In a classic scene from “The Shawshank Redemption,” an inmate escapes from a notorious prison through a sewage pipe.
Andy Dufresne, played by Tim Robbins, doesn’t look so clean when he emerges, but at least he’s free.
We wonder if former Missouri Gov. Eric Greitens felt a similar sensation in the wake of a favorable court ruling last week. A Cole County judge ruled that Greitens didn’t violate Missouri’s Sunshine Law when he and his staff used a shady app that automatically destroys text messages.
The judge ruled that use of the app, known as Confide, didn’t subvert state law covering the retention of government records. That’s because, in this case, communication between certain government employees, including the state’s top executive at the time, was never officially retained in the first place.
Perhaps this ruling is a legally correct interpretation of state law meant to facilitate open government, but it can’t cover up the stench created by the use of technology that’s clearly meant to circumvent transparency.
Before his resignation last year, Greitens’ brief tenure as governor featured a strong tendency toward secrecy, including a dark-money nonprofit with mystery contributors and an app that amounted to the digital equivalent of taking a match to official correspondence.
In a post-Greitens era, Missouri Republicans seem almost queasy when recalling this legacy. The offices of Attorney General Eric Schmitt and Gov. Mike Parson have signed agreements to prohibit the use of text-destroying apps for official use.
These are positive steps, but they amount to Band-Aids that easily can be ripped off if a future administration feels it has something to hide. The best response to the Cole County ruling is legislative action next year to prohibit the use of Confide and similar apps in government business.
The House passed a ban on those kinds of apps in the last session, but the measure couldn’t gain traction in the Senate. At times, the legislation was bogged down in controversy about the release of personal information in correspondence between lawmakers and private citizens.

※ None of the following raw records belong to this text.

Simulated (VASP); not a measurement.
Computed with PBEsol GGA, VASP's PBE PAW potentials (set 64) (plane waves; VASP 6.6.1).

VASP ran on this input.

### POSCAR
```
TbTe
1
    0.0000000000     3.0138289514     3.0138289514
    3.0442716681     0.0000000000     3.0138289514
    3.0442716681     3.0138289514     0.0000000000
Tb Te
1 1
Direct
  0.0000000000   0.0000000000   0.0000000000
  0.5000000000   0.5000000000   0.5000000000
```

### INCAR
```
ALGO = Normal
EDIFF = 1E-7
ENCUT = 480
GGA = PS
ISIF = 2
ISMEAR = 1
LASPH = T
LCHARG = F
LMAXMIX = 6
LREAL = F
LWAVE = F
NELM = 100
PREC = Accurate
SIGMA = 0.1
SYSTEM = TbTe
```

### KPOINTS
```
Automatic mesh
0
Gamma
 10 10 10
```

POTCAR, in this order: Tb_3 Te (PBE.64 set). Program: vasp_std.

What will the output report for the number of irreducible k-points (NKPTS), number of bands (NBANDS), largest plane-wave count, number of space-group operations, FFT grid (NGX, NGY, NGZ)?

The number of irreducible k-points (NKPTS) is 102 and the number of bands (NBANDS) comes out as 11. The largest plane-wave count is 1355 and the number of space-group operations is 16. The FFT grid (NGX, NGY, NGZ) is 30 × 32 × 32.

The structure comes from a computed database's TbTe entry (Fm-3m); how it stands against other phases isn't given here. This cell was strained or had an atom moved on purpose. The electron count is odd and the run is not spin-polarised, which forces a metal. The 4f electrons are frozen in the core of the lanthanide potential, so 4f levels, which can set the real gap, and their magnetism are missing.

The release of information and the destruction of information are different issues. In 2019, lawmakers should take another stab at deleting these apps.
If they fail to act, elected leaders run the risk of being overtaken by advances in technology and the public’s clear and consistent preference for open government. Remember that failure to pass simple curbs on gifts from lobbyists led to a voter-led initiative with all kinds of baggage attached.
Escaping from the pipe is only half the battle. When it comes to these apps, now is the time to turn on the hose.